Revstek
All posts
sales coachingcall reviewrevenue operationssales enablementAI sales toolsGTM strategy

The Call Review Bottleneck: Why Sales Coaching Starts with Bad Data (And How to Fix It)

Shahzeb Ali·June 24, 2026·9 min read

The Coaching Session That Wastes Everyone's Time

You've seen this play out. A manager blocks 30 minutes on Friday for a 1:1 coaching session. The rep shows up. The manager pulls up a Gong call from earlier in the week — the only one they had time to skim — and spends the first 12 minutes scrubbing through the recording trying to find the moment that "felt off."

By the time they actually talk about what happened, there are 18 minutes left. Half of those go to surface-level observations ("you talked too much in discovery"), and the rest gets eaten by the rep defending their approach. No structured feedback. No pattern recognition. No measurable behavior change.

This isn't a coaching problem. It's a data problem. And it's the single biggest reason sales coaching programs fail to move the needle on win rates.

According to Avoma's analysis, sales managers in most companies review less than 1% of all sales calls. That number tracks with what we see across our client base. When coaching is built on a sample size that small — and an unstructured one at that — you're not coaching. You're guessing.

Why Most Call Review Processes Are Broken

The conventional wisdom is that managers need to "review more calls." That's not the answer. Managers don't have the time, and even if they did, watching three hours of Zoom recordings doesn't make anyone a better coach. The real problem sits in three places:

1. The Selection Problem

How do most managers pick which calls to review? Be honest: it's usually the call from the deal that just blew up, or the one from the rep who's underperforming. That's reactive review. You're studying losses, not patterns.

The calls that should get reviewed — the ones where a rep handled a tough objection unusually well, or where a deal turned a corner — never get surfaced because nobody flagged them. You end up with a coaching program biased toward failure analysis instead of replicating wins.

2. The Preparation Problem

MySalesCoach's recent research on why coaching sessions fail nailed it: managers come to deliver answers rather than listen. They walk into the session having already decided what's wrong. The "review" becomes a delivery mechanism for the manager's pre-formed opinion, not an actual analysis of what happened on the call.

This happens because managers don't have time to genuinely prepare. So they fake it. The rep can tell. Trust erodes. Coaching becomes a checkbox.

3. The Data Quality Problem

Even when managers do review calls, the underlying data they're working with is usually a mess. CRM fields are half-filled. Call dispositions are inconsistent. Deal stages don't match what's actually happening on the call. So when a manager tries to connect coaching feedback to pipeline outcomes, they can't.

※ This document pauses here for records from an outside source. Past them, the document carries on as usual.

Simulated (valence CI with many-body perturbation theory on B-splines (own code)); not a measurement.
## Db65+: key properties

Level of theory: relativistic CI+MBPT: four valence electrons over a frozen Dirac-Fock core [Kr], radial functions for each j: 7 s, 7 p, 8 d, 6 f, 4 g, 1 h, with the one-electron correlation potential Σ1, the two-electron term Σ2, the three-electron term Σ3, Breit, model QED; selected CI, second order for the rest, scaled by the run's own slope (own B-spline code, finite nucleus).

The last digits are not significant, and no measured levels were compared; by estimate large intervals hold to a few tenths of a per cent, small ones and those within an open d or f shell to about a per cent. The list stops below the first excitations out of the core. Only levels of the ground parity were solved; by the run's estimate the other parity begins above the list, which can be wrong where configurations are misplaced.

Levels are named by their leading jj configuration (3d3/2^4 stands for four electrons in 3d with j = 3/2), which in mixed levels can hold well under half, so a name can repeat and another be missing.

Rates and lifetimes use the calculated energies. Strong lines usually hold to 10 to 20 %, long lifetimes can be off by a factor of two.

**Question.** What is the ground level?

This is the same dynamic we see across GTM tech stacks. As one SyncGTM analysis put it bluntly: the single highest-ROI change most B2B sales teams can make is fixing data quality before adding more tooling. That applies to call review just as much as it does to outbound prospecting.

What Bad Call Review Actually Costs You

When your coaching sessions start with bad data, here's what compounds over a quarter:

  • Reps don't trust the feedback. If a manager's observation feels cherry-picked or out of context, the rep dismisses it. No behavior change.
  • You can't identify pattern issues. Is your team losing deals because of discovery weaknesses or because of pricing pushback? Without structured review across calls, you can't tell.
  • New hires take longer to ramp. Without a library of tagged, summarized "good" and "bad" calls, onboarding becomes anecdotal.
  • Top-performer behaviors don't transfer. You know your best AE closes deals differently. You can't articulate how. So the rest of the team can't replicate it.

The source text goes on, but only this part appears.